1. Facts of the Case
The assessee (your client), during the relevant financial year, has invested a sum of ₹5,50,000 in a Fixed Deposit (FD) in the name of his wife, who:
- Is a housewife
- Has no independent income
- Is not an assessee under the Income Tax Act
The interest accrued on this FD has not been offered to tax, and the assessee seeks clarification and legal advice on whether this interest needs to be disclosed in his own return or whether it can be treated as the wife’s income.
2. Issues in the Case
- Whether the interest income accruing on the FD held in the wife’s name is taxable in the hands of the wife or the assessee (husband)?
- Can the assessee legally avoid showing the interest income in his return by investing in the spouse’s name?
- Whether clubbing provisions under the Income Tax Act apply in such cases?

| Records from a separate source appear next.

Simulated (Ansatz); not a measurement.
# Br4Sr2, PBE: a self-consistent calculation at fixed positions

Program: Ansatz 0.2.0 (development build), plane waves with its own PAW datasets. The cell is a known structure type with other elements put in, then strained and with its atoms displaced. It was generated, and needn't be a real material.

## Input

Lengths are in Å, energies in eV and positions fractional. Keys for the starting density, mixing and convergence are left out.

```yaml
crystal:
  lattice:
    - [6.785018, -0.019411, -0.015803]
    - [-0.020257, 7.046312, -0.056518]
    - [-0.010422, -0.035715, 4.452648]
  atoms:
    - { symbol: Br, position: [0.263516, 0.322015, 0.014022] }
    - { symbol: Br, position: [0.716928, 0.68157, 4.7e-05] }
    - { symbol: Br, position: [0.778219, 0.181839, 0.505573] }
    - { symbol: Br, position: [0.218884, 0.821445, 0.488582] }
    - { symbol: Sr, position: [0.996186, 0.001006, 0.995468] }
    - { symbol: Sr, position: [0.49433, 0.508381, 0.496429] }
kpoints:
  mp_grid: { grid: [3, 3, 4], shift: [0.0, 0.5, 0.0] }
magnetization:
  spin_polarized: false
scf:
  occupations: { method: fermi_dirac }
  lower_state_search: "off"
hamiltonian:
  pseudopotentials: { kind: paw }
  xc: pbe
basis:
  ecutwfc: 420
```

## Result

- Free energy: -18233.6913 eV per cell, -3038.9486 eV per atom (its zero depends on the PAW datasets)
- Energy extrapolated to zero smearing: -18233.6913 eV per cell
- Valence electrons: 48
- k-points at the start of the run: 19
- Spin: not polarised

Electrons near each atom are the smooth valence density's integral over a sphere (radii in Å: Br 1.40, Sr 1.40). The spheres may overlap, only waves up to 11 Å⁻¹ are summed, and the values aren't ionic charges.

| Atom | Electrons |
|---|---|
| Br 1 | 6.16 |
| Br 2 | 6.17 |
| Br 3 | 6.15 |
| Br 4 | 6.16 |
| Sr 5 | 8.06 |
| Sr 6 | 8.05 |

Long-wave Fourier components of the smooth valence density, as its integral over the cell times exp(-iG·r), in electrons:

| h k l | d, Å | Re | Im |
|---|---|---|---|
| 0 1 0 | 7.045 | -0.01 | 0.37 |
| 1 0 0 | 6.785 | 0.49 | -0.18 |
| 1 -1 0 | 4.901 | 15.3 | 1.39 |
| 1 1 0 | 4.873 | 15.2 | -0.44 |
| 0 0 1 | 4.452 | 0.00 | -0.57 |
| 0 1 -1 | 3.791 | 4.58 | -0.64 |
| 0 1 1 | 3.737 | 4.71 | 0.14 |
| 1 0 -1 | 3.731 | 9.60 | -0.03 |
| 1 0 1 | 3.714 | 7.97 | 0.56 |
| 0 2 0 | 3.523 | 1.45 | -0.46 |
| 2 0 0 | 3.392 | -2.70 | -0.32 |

3. Legal Principles and Supporting Judgements
A. Clubbing of Income – Section 64(1)(iv) of the Income Tax Act, 1961
Section 64(1)(iv) of the Income Tax Act states that:
“In computing the total income of any individual, there shall be included all such income as arises directly or indirectly to the spouse of such individual from assets transferred directly or indirectly to the spouse by such individual otherwise than for adequate consideration or in connection with an agreement to live apart.”
Implication:
If the assessee transfers funds (as in this case, ₹5.5 lakh) without adequate consideration to his wife, and income (interest) arises from such transferred asset, it will be clubbed with the income of the assessee.
B. Judicial Precedents
- Seventilal Maneklal Sheth v. CIT (1968) 68 ITR 503 (SC):
The Supreme Court held that indirect transfers also attract clubbing provisions, even if the income accrues in the name of the spouse. - CIT v. Prem Bhai Parekh (1970) 77 ITR 27 (SC):
If a transfer is made without adequate consideration, any income from such asset must be clubbed in the hands of the transferor. - ITAT and CBDT Clarifications:
The name on the FD or bank account is not the deciding factor. What matters is source of the funds and beneficial ownership.
C. Exception to Clubbing:
Clubbing under Section 64(1)(iv) does not apply if:
- The asset was transferred for adequate consideration (e.g., gift in exchange for services or rights), or
- There is a formal agreement to live apart (separation agreement) between the spouses.
In this case, the transfer was a gift with no consideration, and there is no separation.
4. Possible Judgement / Advice
Based on the facts and legal principles:
- The interest income earned on the FD in the wife’s name is not her independent income, but income arising from an asset transferred by the assessee without consideration.
- Under Section 64(1)(iv), the interest income must be clubbed with the assessee’s total income.
- Failure to disclose such interest income may attract penalties under Section 270A (for under-reporting/misreporting of income), and interest under Section 234A/B/C, along with potential scrutiny under Section 143(2).
Final Advice to the Client (Assessee):
As your tax consultant, I strongly advise you to:
- Disclose the interest income arising from the FD (in your wife’s name) in your own Income Tax Return.
- Maintain proper documentation to prove the source of the funds and computation of interest.
- Avoid structuring financial investments in a way that attempts to evade tax using spouse’s identity, as it falls under clubbing provisions and may result in legal complications.